He was mostly a sportsman and playboy, who never really grew up, but he
was to some degree involved in financial matters.  He sat on the boards of several of his
father’s railroads, and he was involved in building the Vanderbilt Hotel in New
York City; apparently he lived in the hotel at least some of the time. He was
divorced for infidelity, and his mistress and a different girlfriend seem to
have killed themselves in different and separate occasions.There is a story
about his death.  He seems to have taken
off the life jacket he got for himself and either put it on an old woman or a
young woman holding an infant. There is no disagreement about another piece of
the story, however. Alfred had never learned how to swim—odd for an inveterate
sportsman. See Greg King and Penny Wilson, LUSITANIA: Triumph, Tragedy, and the
End of the Edwardian Age (2015), the mush better though less gossipy book Erik
Larson, DEAD WAKE: The Last Crossing of the Lusitania (2015), a best seller in
the Sprint of 2015, and, of course, there is Wikipedia.

This case does not represent a significant contribution to the changes mores of American jurisprudence following the Great War. However, a strain of it is there. The plaintiff obviously expounds an different definition of “war,” attempting to use what would now be called the “Strong Ambiguity Rule” for interpreting standardized insurance policies by means of applying international law. The effort fails, and probably rightly so, but the arguments of the plaintiff are culturally advanced. 

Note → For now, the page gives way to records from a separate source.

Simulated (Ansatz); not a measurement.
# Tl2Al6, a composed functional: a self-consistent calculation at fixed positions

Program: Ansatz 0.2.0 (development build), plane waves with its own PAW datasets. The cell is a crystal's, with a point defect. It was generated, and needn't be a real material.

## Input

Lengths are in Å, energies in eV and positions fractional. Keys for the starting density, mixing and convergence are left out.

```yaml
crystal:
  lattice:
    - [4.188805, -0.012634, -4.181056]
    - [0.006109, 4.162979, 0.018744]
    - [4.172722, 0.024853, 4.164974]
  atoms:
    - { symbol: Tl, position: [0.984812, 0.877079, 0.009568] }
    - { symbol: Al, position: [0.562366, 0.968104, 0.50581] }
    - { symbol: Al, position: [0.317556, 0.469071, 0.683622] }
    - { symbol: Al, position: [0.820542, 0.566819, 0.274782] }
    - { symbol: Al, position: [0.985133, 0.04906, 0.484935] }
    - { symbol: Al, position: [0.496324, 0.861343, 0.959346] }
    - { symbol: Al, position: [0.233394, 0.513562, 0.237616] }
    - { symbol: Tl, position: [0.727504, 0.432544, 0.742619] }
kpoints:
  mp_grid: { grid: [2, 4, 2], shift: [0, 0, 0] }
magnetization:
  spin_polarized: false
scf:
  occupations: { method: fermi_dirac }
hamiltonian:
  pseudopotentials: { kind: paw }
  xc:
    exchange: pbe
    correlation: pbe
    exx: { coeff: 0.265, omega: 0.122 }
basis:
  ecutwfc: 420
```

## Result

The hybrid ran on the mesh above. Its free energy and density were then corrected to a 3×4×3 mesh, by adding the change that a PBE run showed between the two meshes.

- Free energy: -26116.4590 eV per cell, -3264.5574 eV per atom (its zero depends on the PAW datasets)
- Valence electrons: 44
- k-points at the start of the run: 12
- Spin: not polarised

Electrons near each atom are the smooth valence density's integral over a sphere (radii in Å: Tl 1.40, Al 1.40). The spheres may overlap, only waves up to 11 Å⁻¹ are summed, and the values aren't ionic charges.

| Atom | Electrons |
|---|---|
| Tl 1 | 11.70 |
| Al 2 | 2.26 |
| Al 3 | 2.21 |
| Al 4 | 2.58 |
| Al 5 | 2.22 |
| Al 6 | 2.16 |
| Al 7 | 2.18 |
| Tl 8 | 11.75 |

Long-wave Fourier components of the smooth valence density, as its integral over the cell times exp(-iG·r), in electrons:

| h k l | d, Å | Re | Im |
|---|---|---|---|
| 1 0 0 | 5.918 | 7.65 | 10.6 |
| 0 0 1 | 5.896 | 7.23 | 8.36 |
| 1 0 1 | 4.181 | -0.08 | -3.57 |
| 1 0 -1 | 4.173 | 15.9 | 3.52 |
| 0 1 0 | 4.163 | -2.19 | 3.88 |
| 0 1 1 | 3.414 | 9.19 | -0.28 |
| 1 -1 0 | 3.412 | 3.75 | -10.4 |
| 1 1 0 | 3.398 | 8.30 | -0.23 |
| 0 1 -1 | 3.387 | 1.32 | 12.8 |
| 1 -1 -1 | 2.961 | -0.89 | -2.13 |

Michael Sean Quinn, Ph.D.,
J.D., C.P.C.U. . . .

The Law Firm of Michael Sean Quinn et

Quinn and Quinn

                                 1300 West Lynn Street, Suite 208

                                             Austin,
Texas 78703

                                                 (512)
296-2594

                                            (512)
344-9466 – Fax

                                E-mail:  mquinn@msquinnlaw.com

                                                                             

[1] For those
readers not accustomed to reading this sort of thing, “Misc” names an official
reporter of the State of New York for trial level courts; “N.Y.S.” names a
publication of Westlaw or Westlaw Next. These are the big brown books one seen
in law offices or many pictures of law offices, e.g., those on the
Internet.  The reader might wish to keep
something in mind. In most states, the “Supreme Court” is the highest court in
the state. The reverse is true in New York state. Thus, the Supreme Court
just cited first, is the trial court level; in many states and in the federal
system, this is—or might be–called the “district court” or the “county court
at law,” as some of them are called in Texas, or—as it is called elsewhere–the
“court of common pleas.” The parallel cite, “N.Y.S.” is “New York Supplement”
and it refers to opinions of the Appellate Division. The second piece in the
cite is to the Appellate Division of the Supreme Court. The initial
“A.D.” means “Appellate Division,” and it is the official report of those
courts in the State of New York. The New York Court of Appeals is the highest
court in New York state now, just as it was then. The official report is
abbreviated “N.Y.,” and it is reported in Westlaw as part of the North East
“district,” Westlaw’s name,  or “N.E.,”
now “___N.E.3d. ____,” with the volume number in the first blank space and the
page number in the second.

[2]
William Cranch (1769-1855) was a lawyer and federal judge who reported cases of
the Supreme Court of the United States during some its early years.  There were several people who did this, one
after another until “U.S.” became the official reported. Judge Cranch did it
from 1801 to 1815. He is a mildly interesting character, a real estate lawyer
and speculator for a while, a relative of Abigail Adams (and therefore by
marriage to John Adams who bailed him out at one point), a relative of John
Quincy Adams, one of the “Midnight Judge” appointments between John Adams and
Thomas Jefferson but then appointed and made Chief Judge by Jefferson himself.
He also swore in two different presidents, John Tyler, and Millard Fillmore.

[3]
There were a series of “Prize” cases decided by the U.S.Supreme Court in its
early days, and Brown was one of
them. “Prize” is a term of maritime referring to right one country to capture
the ships flying the flag of another during war time. The country that captures
a prize gets to keep it.  Often crews received
some of the money. Countries at war could appoint privateers to act for them by
means of a Letter of Marque and Reprisal. The Brown case involved the cargo of a vessel that was trapped in an
American port by the onset of the Was of 1812. The cargo at issue got stuck in
the mud, quite literally, and the issue whether it could be counted as a “prize.”
British law said “Yes,” but Marshall on behalf of the Court said “No.”

Read More

The Lusitania Disaster, The Hammer Case, The Question: Who Died First?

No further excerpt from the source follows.